Andrew Hughes | Category: The Church Community
Over the years, I have enjoyed asking people older than I am what piece of advice/insight they wish they had been given at my age. Over the years, I have gotten a lot of very helpful advice; and every once in a while, a real dud piece of wisdom-- as in the time a guy said “Don’t get enamored with having lots of stuff” to which I was expecting the next line to be something about trust in God and not being materialistic. Instead, he followed that with, “It just takes time- you have to start with nothing,” going on to show me all his accumulated “stuff of life” in his garage.

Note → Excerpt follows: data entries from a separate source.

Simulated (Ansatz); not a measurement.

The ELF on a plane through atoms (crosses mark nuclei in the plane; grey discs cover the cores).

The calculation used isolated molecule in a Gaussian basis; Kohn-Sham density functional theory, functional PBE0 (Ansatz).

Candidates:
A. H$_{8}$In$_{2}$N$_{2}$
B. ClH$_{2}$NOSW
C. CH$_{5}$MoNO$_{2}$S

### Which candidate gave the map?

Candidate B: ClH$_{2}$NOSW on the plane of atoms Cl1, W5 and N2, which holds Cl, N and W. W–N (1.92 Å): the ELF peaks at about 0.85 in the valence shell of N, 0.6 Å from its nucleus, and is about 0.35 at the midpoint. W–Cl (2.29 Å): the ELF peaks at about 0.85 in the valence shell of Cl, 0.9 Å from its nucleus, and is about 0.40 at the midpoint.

Besides a few times like that, people have usually had rich words of input. This past week was another time. As I sat over lunch with a local pastor, 20+ years older than me, he reminded me of something important about discipleship that he wished he had been more cognizant of at my age of 32. He said to make sure you always surround yourself with at least 3 types of people to disciple you: 1) someone younger than you that you are mentoring (although there are certainly times a mentor can be younger), 2) someone who is a peer/in the same scenario of life that can relate well immediately, 3) someone older than you to mentor you through their life experience.
This is not only just good practical advice but I believe there is real Biblical precedence for it.
You can see a strong sense of mentoring in the life of Paul and Timothy. Paul refers to Timothy as his “true child” (1 Timothy 1:2) and “beloved child” (2 Timothy 1:2). There is certainly a tone of baton-passing throughout the letters to Timothy- “This charge, I entrust to you, Timothy, my child, in accordance with the prophecies previously made about you, that by them you may wage the good warfare, holding faith and a good conscience” (1 Timothy 1:18-19). “Let no one despise your youth” (1 Timothy 4:12). Paul had clearly commanded the respect of Timothy enough that Timothy was willing to be circumcised per Paul’s concern for Jewish ministry. Paul even tells us what mentoring should look like – “Treat younger men like brothers” (1 Timothy 5:1). The purpose is that the mentee will themselves be a mentor one day- “and what you have heard from me in the presence of many witnesses entrust to faithful men who will be able to teach others also” (2 Timothy 2:2). Most specifically being a mentor is simply about Jesus, not us- “Be imitators of me, as I am of Christ” (1 Corinthians 11:1). It's not so much about being followed as much as following Christ together.
As Paul writes his letter to the Colossians from prison, I love the way he ends it in 4:7-11. He talks about Tychichus, a “beloved brother and faithful minister and fellow servant” as well as Onesimus a “faithful and beloved brother” whom Paul has sent to give an update to the church in Colossae. He even mentions Aristarchus, who is in prison with him and his friends Mark and Justus who “are the only men of the circumcision among my fellow workers for the kingdom of God.” He specifically says they have been a comfort to him.
At the end of Philippians, also written from prison, Paul expresses his love for the church of Philippi. In fact he says “no church entered into partnership with me in giving and receiving, except you only” (Philippians 4:15).
On the converse side, we see Paul confronting his peer, Peter, over conduct that was out of line with the gospel itself (Galatians 2/Acts 15).
Lest we think Paul was beyond being mentored, don’t forget that immediately upon conversion, he was taken into the home of Ananias of Damascus, which seemed like risky business at first, considering Paul’s past (Acts 9:10-19). We also see that Paul spent a number of days there with the disciples in Damascus (Acts 9:19b). Then upon going to Jerusalem, Barnabas specifically stands up for him, presenting him to the apostles and declaring God’s dramatic change in the life of Paul (Acts 9:26-27). Relationally speaking, in 1 Timothy 5, Paul tells Timothy to look to older men as fathers and older women as mothers. The older should be looking to lead but the younger should be looking for chances to follow.
As I reflect on these 3 levels of discipleship, I see gaps in my life. Chances are that you also find yourself overloaded in one particular category or more drawn to one aspect over another. But our lives need to be filled with all of them. This might seem overwhelming, but don’t think of them all as large groups of people. Instead, aim to fill each slot with at least one individual. Let’s make sure we are involved in all 3 levels of discipleship- leading, following, and partnering together with others.